This country is nothing short of amazing, and couldn’t be more different to what we are used to in Europe (or even America and Canada, if that’s where you are joining us from today). The jungle engulfs most of the country, stretching all the way out to the coast giving you stunning, lush scenery with monkeys and sloths hanging out on the beach and colourful parrots flying over the blue skies ahead. The cities are hot and full of life and culture with a notable Latin American feel, and the mountains surrounding San José are littered with waterfalls and volcanoes to explore, so there’s no worries about post-race activities if you’re into that sort of thing.
Though the race is a four day event, you can expect at least six days of being looked after, from the first night in the hotel, complete with lagoon-like pool and top notch food served in the garden, right through to the transfers, full board catering and occasional uplift segments during the race. Some of the locals would set up table stalls to sell locally farmed coffee, handmade trinkets and (everyone’s favourites) empanadas; a Latin America stuffed pastry that could be sweet or savoury.
The campsite was built into a mountain side, and was trimmed and trimmed especially to create a clear deck for post-race parties around the wooden bar, or for simply chilling out and recovering with new friends on the bean bags, admiring the views into the valley. Seeing as we spent every night at the campsite, and ventured back to base every lunch, a wonderful community feel came about the race, and it felt as much like a bunch of mates on a camping holiday as it did a serious race. Food was pretty spot on, well, assuming you like rice and meat, as that’s pretty much the Costa Rican standard. The campsite doesn’t move, so this allowed the race a unique opportunity to cater home-cooked food for breakfast, lunch and dinner. The gazebo “mess hall” also created a good community feel with riders bonding over rice and racing stories. There’s no worry of being short on carbs, but the on-site chef was also willing to make special meals for veggies and vegans, even if he did think it was a tad weird.

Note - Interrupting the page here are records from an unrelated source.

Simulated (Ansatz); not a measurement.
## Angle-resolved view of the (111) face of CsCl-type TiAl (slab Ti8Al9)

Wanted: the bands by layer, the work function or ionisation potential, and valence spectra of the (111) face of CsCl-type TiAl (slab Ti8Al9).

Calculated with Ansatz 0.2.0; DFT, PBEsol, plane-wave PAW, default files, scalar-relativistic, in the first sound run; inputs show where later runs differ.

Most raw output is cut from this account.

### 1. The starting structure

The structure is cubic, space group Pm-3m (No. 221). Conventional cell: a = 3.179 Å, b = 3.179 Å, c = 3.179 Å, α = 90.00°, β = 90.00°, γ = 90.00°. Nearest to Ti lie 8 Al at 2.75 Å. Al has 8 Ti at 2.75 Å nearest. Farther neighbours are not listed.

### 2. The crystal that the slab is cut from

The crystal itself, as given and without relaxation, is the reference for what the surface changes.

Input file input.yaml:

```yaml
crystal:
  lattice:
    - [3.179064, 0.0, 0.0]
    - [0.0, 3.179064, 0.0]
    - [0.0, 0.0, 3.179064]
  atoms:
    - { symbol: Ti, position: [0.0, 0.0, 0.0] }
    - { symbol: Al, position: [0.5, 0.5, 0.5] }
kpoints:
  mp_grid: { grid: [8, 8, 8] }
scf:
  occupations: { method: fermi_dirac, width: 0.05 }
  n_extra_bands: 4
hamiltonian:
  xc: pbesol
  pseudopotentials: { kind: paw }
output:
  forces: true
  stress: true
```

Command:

The Prologue was a short one-stager after arriving in the jungle, bagging your preferred tent and building your bike. The stage was incredibly rocky with boulder fields to negotiate and rock gardens to barrel through. The Terrain was steep with switchbacks and corners hand carved deeply into the open fields to create loose, dry lines. It appears Jay Balabas, co-organiser and course builder, wanted a super technical first ride-out to set the expectations for blind riding, as well as slow people down on the first stage - a stage that usually has people sprinting out with a little too much excitement.
This would be the first full day, and Jay quite rightly put the longest climb in early on in the event when people still had the energy, totalling four stages all accessed by your own power. One and a half hours of hike-a-bike may not be to everyone’s taste, but the views at the top of a scorched, jungle-lined mountain range were not to be sniffed at. At the top you are treated to proper jungle wood, but the terrain is largely dry and dusty, often loose and natural, but with surprisingly very little in the way of roots. Jay had seemingly scoped out all the steepest gradients of the wood and either cleared a long, steep shoot for us to run out or carved some extremely tight switchbacks for us to negotiate. End turns wouldn’t have gone amiss here, and if you’ve never experienced “brown powder”, then you'll be in for a wild ride; this is deep loose dirt that behaves more like skis on fresh snow than riding a bike.
This was uplift day, so we got shuttled to the top of the mountains, above the cloud forest to begin the longest stage of the week. There’s a satisfying feeling to be had from riding a mountain from top to bottom, especially when the terrain is as varied as what we'd encountered; from natural woodland with loads of flow, to super steep switchbacks and technical single track carved out of sand-like brown powder. We ventured through open clearings in the jungle, and descended down jagged boulder fields, eventually arriving in the valley with a river bed of smooth boulders to negotiate. The trails are everything you’d expect, and yet not at all what you’d expect. Shuttling up to ride this trail again was a treat, not a chore.
On the finial day we used the shuttles again to ride two tracks, then finish early for bike-packing and final celebrations. The Red Bull DJ truck pulled up on the side of the mountain edge to blare tunes out into the valley through to early hours of the morning while one of the locals served classic Costa Rican beer and some rather potent alcoholic punch. There were a few green faces on the transfer buses back into the city the next day, that was for sure.
I stayed in the country for a few days to visit some volcanoes and beaches, and my time was made abundantly more enjoyable after making friends with a bunch of Canadians and a couple of Americans during the race - people I will forever keep in touch with - a sure sign that this race is one of the best out there for atmosphere as well as location, and one that absolutely has to be on your ‘to do’ list for enduro stage races.
TransCR entries go live on 12th September 2017, with racing due for 13-18th February 2018 with only 100 riders accepted.